We’ve previously discussed the basics of performance advertising for mobile app user acquisition. in this post, we’re looking at how to make sure you maximize results by targeting and testing campaigns appropriately.
Mobile performance advertising is both:
- A type of campaign: ads that run on mobile apps and websites and are designed to drive installs for an app, and
- A type of media placement: ads for which the advertiser pays only when a user installs the advertised app (in mobile lingo, this is called CPI or “cost-per-install” advertising)
On the branding side of mobile marketing, advertisers generally know their target audiences very well. Ad platforms and publishers then simply build campaigns around that knowledge.
It’s smart to keep an open mind about where your apps run. You might find quality traffic where you least expect it. Within that traffic, your goal should be to convert the highest lifetime-value (LTV) targets—prospects who will not only install your app but continue to use it and spend money through it over time. These high-value users are the white whales of performance advertising. (Note: This is just a metaphor. We love whales. We don’t hunt them for real.)
Whale-spotting: Who qualifies as a high-value user?
Every app developer or publisher has a different way of recognizing the white whales among their install base, but these are the most common criteria:
- Retention: Are they still using the app on Day 1, 7, 30? You can set the timeline to whatever measurement makes sense for your app.
- In-app purchases: Did they buy something? This is sometimes measured as a gross dollar amount or a specific number of transactions.

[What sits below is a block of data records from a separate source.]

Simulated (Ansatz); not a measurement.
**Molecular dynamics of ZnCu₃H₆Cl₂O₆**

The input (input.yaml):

- Subscription or utilization: Did the user perform an action indicating engagement? For example, did they stream a show? Have they completed several levels of your game? Did they use your wayfinding?
Finding these white whales requires testing and optimization, plus a whole lot of collaboration with your performance advertising partner.
Step 1: Cast a wide net and test every source.
In this case, a “source” can be any mobile site or app. The idea is to test your ad on different kinds of sources across multiple categories—games, retail, entertainment, utility apps, etc. Then look at the data and see which sources deliver the the most installs, and which sources deliver the highest lifetime-value installs (those white whales again).
We recommend letting the campaign run for at least two weeks, collecting data all the while. Giving it a couple of weeks allows for different usage and spending patterns on various apps, so you have enough data to provide an accurate picture of performance—and can make sound decisions moving forward.
Step 2: Fish where the fishing’s good.
By analyzing the data, you can identify the best-performing apps in terms of installs and high-value users. Focus your campaign spending there. Work with your platform partner—the more you collaborate and share information, the more they can help you.
For example, let’s say we are running an install ad in an entertainment app and 100 people download the app we’re advertising. Eighty of those people go on to spend money in our app—victory! This tells us that we want to focus more spend on this newly identified white whale entertainment app. At the same time, we might find that a utility app delivers 100 installs as well, but only three of them make in-app purchases. So we may avoid running ads on this particular utility app in the future. (But maybe not—more on that in a moment.)
Step 3: Repeat
Keep monitoring the data to see how performance shifts across the traffic. Things can change seasonally. For example, a sports app might see a lot more traffic and spending during the playoffs. Keep your eye on the sources delivering your best users, as well as your overall ROI. (In this case, ROI refers to how much you’re spending on acquisition vs. the user’s spend on and within your app.)
It’s really that simple. It takes patience and collaboration, but steady stewardship can maximize the results of your mobile performance campaign(s).
Here are few additional tips and best practices we’ve learned from our experience with performance campaigns:
- Develop an ongoing schedule for monitoring and optimization. (We recommend weekly.)
- As you optimize, split up your campaign and try some whitelisting. A “whitelist” is a list of your very best source apps and mobile websites. Explore opportunities to maximize the value of each source on this list. For example, you might increase the frequency of your ads on these sources. This may increase your cost per install, but if that spend is delivering the highest value users at a higher volume, it’s surely worth it!
- While you’re whitelisting, keep up your presence on the rest of the traffic. Monitor this “run of network” group for any changes or performance improvements, looking for sources that suddenly start to deliver for you. Things can and do change, and platforms are always adding new sources. This practice helps you avoid over-saturating the whitelist apps, spreads your risk, and keeps you open to fresh opportunities.
- Refresh your ad creative monthly to help avoid saturation.
- Don’t be afraid to pause your campaign on certain sources if the data shows that performance is falling off.
- Don’t assume anything. Just because a streaming app campaign worked really well on one source, don’t assume that another streaming app campaign will have the same results, or that you can “set it and forget it.” You must continually look at the data. (Let’s say that again: Look. At. The. Data.) This is the “maybe not” we mentioned in Step 2—you have to keep testing sources to find where the most value is.
- Look at your performance campaign like a well-run investment portfolio. You want a mix of different sources, and you should be constantly tweaking the mix to maximize your returns.